~ Monday, November 18, 2013
Thank you, Amy, for that kind introduction. I would also like to thank both the American Bar Association and the American Bankers Association for hosting this money laundering enforcement conference and inviting me to speak today. I am honored to be here, especially on the 25th anniversary of this important conference, which provides invaluable Bank Secrecy Act and anti-money laundering training – and underscores the vital importance of the compliance function at financial institutions.
As all of you know, banking and financial services play a vital role in our country. They spawn growth, spread risk, facilitate the creation of jobs, and generally drive our economy. Without it, much of the prosperity that allows for our freedoms and our power in the world would not exist.
But it is also susceptible to abuse. It can be used to launder the illegal proceeds of criminal and terrorist organizations. It can be used to defraud people, particularly when the transactions are complex. And the flow of dollars through our financial system is so large, that even a small fraudulent adjustment of a rate or a fee can result in billions of dollars being illegally diverted. Just as the financial industry has the power to create great good, it has the power to create great harm. The crash in 2008 was a stark reminder of this power to harm.
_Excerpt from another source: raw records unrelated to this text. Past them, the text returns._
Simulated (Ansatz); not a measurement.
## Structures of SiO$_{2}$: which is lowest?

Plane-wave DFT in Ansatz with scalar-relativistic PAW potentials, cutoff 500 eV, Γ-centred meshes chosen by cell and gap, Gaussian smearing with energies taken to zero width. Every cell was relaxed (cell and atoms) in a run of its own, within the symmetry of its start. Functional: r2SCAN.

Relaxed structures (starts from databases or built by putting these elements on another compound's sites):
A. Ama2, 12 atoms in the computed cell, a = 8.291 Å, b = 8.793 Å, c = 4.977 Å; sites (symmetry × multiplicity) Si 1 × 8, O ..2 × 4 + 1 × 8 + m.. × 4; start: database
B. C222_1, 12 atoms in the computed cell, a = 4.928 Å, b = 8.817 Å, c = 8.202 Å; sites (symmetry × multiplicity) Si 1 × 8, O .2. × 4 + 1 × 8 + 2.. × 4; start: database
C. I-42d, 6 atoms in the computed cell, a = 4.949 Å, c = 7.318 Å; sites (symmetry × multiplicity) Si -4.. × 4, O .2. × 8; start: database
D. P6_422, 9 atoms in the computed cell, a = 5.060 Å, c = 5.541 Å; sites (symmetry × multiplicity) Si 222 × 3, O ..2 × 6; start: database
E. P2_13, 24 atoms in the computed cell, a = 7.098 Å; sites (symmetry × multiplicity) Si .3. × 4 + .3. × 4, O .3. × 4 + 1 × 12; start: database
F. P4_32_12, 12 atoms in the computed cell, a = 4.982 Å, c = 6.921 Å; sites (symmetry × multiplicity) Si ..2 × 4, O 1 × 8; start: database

At the Department of Justice, we know that compliance officers within financial institutions, and the lawyers, bankers, and others who work with them, are the first line of defense against abuse within these institutions. Compliance officers are critical to protecting both a bank’s reputation and its bottom line. They’re essential when it comes to preventing criminal activity – and if that effort is not entirely successful, detecting and reporting such conduct. It is not an exaggeration to say that compliance is fundamental to protecting the security of our financial institutions and is essential to the integrity of our entire financial system.
Despite, and in some ways because of, this crucial role, I know that working in compliance is often difficult. Compliance is seldom thought of as a “money-maker” for any bank, and it may be challenging to get sufficient resources and authority to do the job well. To some, compliance may not seem to fit within the culture of a fast-moving, cutting-edge institution. And at times, certain business units or managers may seem downright hostile toward the compliance function.
We at the Department of Justice understand this reality. And we appreciate that, despite these challenges, you and your colleagues are fully committed to helping protect the integrity of your institutions and our financial system.
I want to assure you today that I am grateful for that, because you are our strongest partners in the fight against money laundering, fraud, and other financial crimes. You’re in a unique position to understand that a strong compliance culture is not only good for a bank’s overall standing and reputation in the business community, it is ultimately good for its business.
Right now, compliance within financial institutions is of particular concern to the Department, because we have recently seen cases that involved not only criminal conduct by bank customers, but – more concerning – serious criminal conduct by bank employees, including managerial employees. I’d like to speak with you today about how the Department evaluates financial institutions that violate the law, along with some of the considerations that all bankers should be mindful of as they decide how their institutions should operate.
I want to begin with the fundamental proposition that no individual or business – including a financial institution – is immune from prosecution. As I’m sure you’ve noticed, the Justice Department is taking a hard look at financial institutions in all areas – including AML, BSA, IEEPA, securities laws, tax violations, and all other forms of financial fraud. We are committed to holding banks and their employees responsible for their misconduct.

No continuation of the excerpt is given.